The ship will travel to Gulf Copper Galveston for drydocking and repairs, costing around $35 million. The damages are related to exposure to salt, foam, and silt, which has caused leaking in the hull. The repairs will take somewhere between 12 and 14 months.

The Battleship Texas Foundation will livestream the journey throughout the day Wednesday on their YouTube Channel and their Facebook Group. The social media page will also feature live tracking of the ship’s progress.

Since 2010, the ship has had around 35 leaks repaired. The 110-year-old battleship, launched in May 1912, served in both world wars before it was decommissioned and commemorated as a museum in 1948. It has not been moved since 1988 when it was last sent to Galveston for repairs.

The ship played a crucial part in both conflicts and was one of the ships which carried soldiers home from Japan after World War II.

When commissioned, the ship was the first navy ship to launch an aircraft and mount anti-aircraft guns and one of the first to receive protection radar. It was also the first U.S. battleship to become a permanent museum and to be declared a U.S. National Historic Landmark.

After receiving repairs in Galveston, the ship will not return to the Houston area but will end up at a different permanent residence that is still undecided.

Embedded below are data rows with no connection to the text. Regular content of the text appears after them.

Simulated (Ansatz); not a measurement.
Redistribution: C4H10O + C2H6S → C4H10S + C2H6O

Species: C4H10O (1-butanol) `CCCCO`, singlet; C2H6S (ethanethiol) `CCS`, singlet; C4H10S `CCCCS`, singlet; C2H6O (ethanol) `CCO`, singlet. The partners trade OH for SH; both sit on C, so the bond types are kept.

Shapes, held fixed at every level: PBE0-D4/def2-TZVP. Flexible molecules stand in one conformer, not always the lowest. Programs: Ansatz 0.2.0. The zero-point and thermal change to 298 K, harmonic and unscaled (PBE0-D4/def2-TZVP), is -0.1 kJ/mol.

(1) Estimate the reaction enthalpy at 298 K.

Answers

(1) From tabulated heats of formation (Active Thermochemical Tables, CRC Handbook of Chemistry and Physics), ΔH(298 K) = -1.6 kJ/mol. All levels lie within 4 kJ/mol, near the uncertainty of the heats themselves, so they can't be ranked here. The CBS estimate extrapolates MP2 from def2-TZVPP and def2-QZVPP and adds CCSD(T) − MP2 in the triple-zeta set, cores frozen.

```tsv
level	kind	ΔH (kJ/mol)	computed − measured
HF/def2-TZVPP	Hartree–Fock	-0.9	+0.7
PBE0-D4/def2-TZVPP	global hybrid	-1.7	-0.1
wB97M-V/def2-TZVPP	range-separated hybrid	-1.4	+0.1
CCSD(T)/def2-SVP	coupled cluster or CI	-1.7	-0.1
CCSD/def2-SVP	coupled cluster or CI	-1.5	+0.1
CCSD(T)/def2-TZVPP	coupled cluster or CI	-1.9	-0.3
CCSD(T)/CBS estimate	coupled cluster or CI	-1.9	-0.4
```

The Battleship Texas Foundation executive director, Bruce Bramlett, said the museum has never generated enough cash flow to justify keeping and maintaining it where it is. While the site has received around 80-90,000 visitors a year, it needs approximately 250,000 to remain afloat.

Tugboats will pull the ship from San Jacinto on Wednesday and arrive in Galveston later in the day, causing water traffic restrictions in the Houston Ship Channel.